It’s interesting to walk through an enormous grocery store on the evening of a day when I’ve been reading about the end of World War II, when most of the world except for America was badly damaged and people in Europe and Asia were hungry, many on the verge of starvation. People were eating rodents, crows, dogs, scavenging in the ruins for edible garbage. If you wanted good food, you had to pawn the silverware and go to a black market. This happened within the lifetime of some of us.

No wonder my parents in 1947 bought themselves an acre of land and built a house on it, keeping half an acre for garden, and every summer, we went through a frenzy of canning to fill the basement shelves with jars of corn, peas, beans, tomatoes, squash, and jams and jellies. Six children under their roof and we never went hungry.

My generation, which came of age in the 1950s, was the beginning of teenagerness: we adopted our own mode of dress, our own music, our standard of coolness, which was based on alienation from the previous generation. Adolescence, as we defined it, would not have been tolerated in a time of hardship and scarcity, but we reveled in self-consciousness. Some of us maintained immaturity right up to retirement. We called it The Arts but really it was adolescence.

And now we discover that old age is utterly anonymous. Past 70, we’re all marching into the swamp and it’s the same swamp for everyone. Bombs are falling around us, friends are struck down, eventually we will be, too. We live day to day, the huddled masses of the aged and infirm, watching our successors march on ahead.

What bothers me is that we’re cutting music and drama in the public schools to pay for Gramma to get an MRI if she has a headache and pay for Viagra at $10 per pill to give men in nursing homes to keep them from rolling out of bed at night. Why? Because we old-timers vote and children don’t.

The old need to look after the young and honor the future. I run into people who retired on lovely pensions at 62 and now enjoy making bad art and writing stuff nobody wants to read, an enormous bulge of aging boomers squeezing through the pension pipeline, their expensive health care paid for by semi-literate 30-year-olds penalized by lousy schools where languages were dropped and tests dumbed down and class size rose past 30 and 35, who are now forced to support a growing population of seashell collectors and bad poets and people making videos of the Grand Canyon. After 27 years as Assistant Vice President for Institutional Advancement at the Associated Federation of Organizations, you now get to be a teenager again.
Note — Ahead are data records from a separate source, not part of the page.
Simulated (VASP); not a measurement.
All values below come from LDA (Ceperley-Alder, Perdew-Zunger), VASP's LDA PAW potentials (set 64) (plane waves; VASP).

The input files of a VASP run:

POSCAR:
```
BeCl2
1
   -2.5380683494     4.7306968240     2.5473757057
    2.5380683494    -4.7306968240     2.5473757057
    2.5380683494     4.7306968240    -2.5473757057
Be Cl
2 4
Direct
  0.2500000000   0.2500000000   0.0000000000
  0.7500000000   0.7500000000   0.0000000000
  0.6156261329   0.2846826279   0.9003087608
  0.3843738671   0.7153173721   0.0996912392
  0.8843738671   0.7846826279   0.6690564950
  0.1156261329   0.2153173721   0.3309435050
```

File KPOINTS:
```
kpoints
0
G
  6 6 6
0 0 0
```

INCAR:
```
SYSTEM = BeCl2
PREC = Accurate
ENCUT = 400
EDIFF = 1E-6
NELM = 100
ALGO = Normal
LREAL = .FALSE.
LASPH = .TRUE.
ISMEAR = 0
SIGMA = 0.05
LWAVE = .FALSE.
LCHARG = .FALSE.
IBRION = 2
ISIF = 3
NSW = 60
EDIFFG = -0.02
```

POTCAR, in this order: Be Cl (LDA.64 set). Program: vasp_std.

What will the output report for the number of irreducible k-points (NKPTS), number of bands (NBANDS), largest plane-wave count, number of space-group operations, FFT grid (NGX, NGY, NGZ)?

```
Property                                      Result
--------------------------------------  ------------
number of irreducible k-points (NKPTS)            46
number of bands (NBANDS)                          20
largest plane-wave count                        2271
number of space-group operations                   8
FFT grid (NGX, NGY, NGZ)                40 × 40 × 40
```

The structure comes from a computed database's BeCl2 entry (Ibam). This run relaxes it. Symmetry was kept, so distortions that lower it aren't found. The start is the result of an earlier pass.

That is what I think of as I look at the $6 can of hydrogenated citrus-flavored organic zero-calorie caffeinated water guaranteed to whip up your metabolism and make you skinny and youthful again. And so I don’t buy it. I go home and, out of solidarity with my ancestors who endured hardship of many kinds, I put a glass under the tap and fill it with water. No ice, no lemon, no sparkle. When you can appreciate a glass of pure water, you’ve touched base with reality. You are back in 1950, on Grandma’s back step, pushing the pump handle down, holding your tin cup under the spout. The chickens cluster around for their share and the barn cats. Some places in the world know terrible drought, but not us. Praise God for His grace and goodness.